Visa Inc. said the endorsement of a mobile communications trade group will help it increase its share of the international money transfer market and help establish broader standards for the industry.
The San Francisco company is expected to announce today that the GSM Association has endorsed Visa as a provider of mobile money transfers. The London trade group represents more than 750 mobile phone operators that use the Global System for Mobile standard for wireless communications.
Visa, which is already working with the trade group on mobile tests, is not the first payment company to be endorsed this way. In 2007, Western Union Co. signed an agreement to develop international transfer services with the GSM Association. And Visa is one of three partners the trade group will name today; the other two are Royal Bank of Scotland Group PLC and Belgacom International Carrier Services.
Visa executives said the increased relationship with the GSM Association will help it develop its mobile payments and money transfer strategies.
Money transfers especially have been moving up the agenda for Visa, which last year unveiled a number of initiatives to test card- and phone-based transactions in the United States and abroad. (Most U.S. wireless carriers, except AT&T Inc. and T-Mobile USA, use the CDMA format, while the rest of the world prefers GSM.)

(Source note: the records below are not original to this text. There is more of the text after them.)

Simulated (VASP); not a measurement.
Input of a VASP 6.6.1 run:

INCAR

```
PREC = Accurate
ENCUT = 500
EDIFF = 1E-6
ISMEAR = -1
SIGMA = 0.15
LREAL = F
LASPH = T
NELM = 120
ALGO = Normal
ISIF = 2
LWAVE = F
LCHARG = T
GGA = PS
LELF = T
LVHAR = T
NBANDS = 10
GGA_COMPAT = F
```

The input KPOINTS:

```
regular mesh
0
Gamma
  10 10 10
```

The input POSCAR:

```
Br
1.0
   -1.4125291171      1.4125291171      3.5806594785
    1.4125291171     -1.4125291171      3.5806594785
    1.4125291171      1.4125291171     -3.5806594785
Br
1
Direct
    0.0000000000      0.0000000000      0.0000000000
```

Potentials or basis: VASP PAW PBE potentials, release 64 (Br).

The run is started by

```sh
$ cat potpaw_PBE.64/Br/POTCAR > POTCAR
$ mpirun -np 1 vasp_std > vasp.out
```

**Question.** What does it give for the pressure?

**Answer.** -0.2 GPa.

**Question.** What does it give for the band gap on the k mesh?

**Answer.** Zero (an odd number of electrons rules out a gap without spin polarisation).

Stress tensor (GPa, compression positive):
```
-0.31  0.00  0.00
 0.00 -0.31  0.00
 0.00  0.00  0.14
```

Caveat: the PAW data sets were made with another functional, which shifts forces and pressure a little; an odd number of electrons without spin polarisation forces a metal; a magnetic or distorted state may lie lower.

"This relationship will help us accelerate the delivery of services and get it right," Pam Zuercher, Visa's head of mobile initiative, said in an interview Tuesday from the four-day GSMA Mobile World Congress in Barcelona. "We think there's an enormous opportunity for synergies between two of the largest networks in the world: mobile and financial services."
The endorsement recognizes that "what Visa does well today is move money," Ms. Zuercher said. "Because the network is already established, they certainly see the opportunity to leverage" it.
Visa already works with the GSM Association to test mobile payments at the point of sale. It has started tests in Canada, Switzerland, France, and the United Kingdom, and it has completed trials in Australia, Malaysia, and Taiwan.
Elizabeth Buse, Visa's global head of product, said in a press release that the tests "have enabled us to refine the technology, security, and processing requirements necessary to make mobile payments a reality."
Visa said Tuesday that its new relationship with the GSM Association will take that collaboration a step further to develop international standards for mobile transfers and payments and to help financial institutions enter the market for such payments more rapidly.
Ms. Zuercher said Visa and the GSM Association would be establishing a working group to define the standards and to identify and address gaps in the mobile payment infrastructure. "There's been a lot of focus to date that's centered around contactless." However, "as we're really looking at mobile as a channel, there's additional standards work that needs to happen," she said. "It's really critical that we've got this partnership in place, so that we have the opportunity to make sure that the standards we have in place will work for both."
She also said establishing such standards would benefit many different companies. "Mobile as a channel requires us to work with multiple providers. … This allows us to more deeply work with the operators."
Bill Gajda, the GSM Association's chief commercial officer, said in the Visa press release that the company's "comprehensive mobile strategy, its extensive experience in enabling consumers to transfer funds across borders and domestically, combined with its flexible approach, were deciding factors in our selection."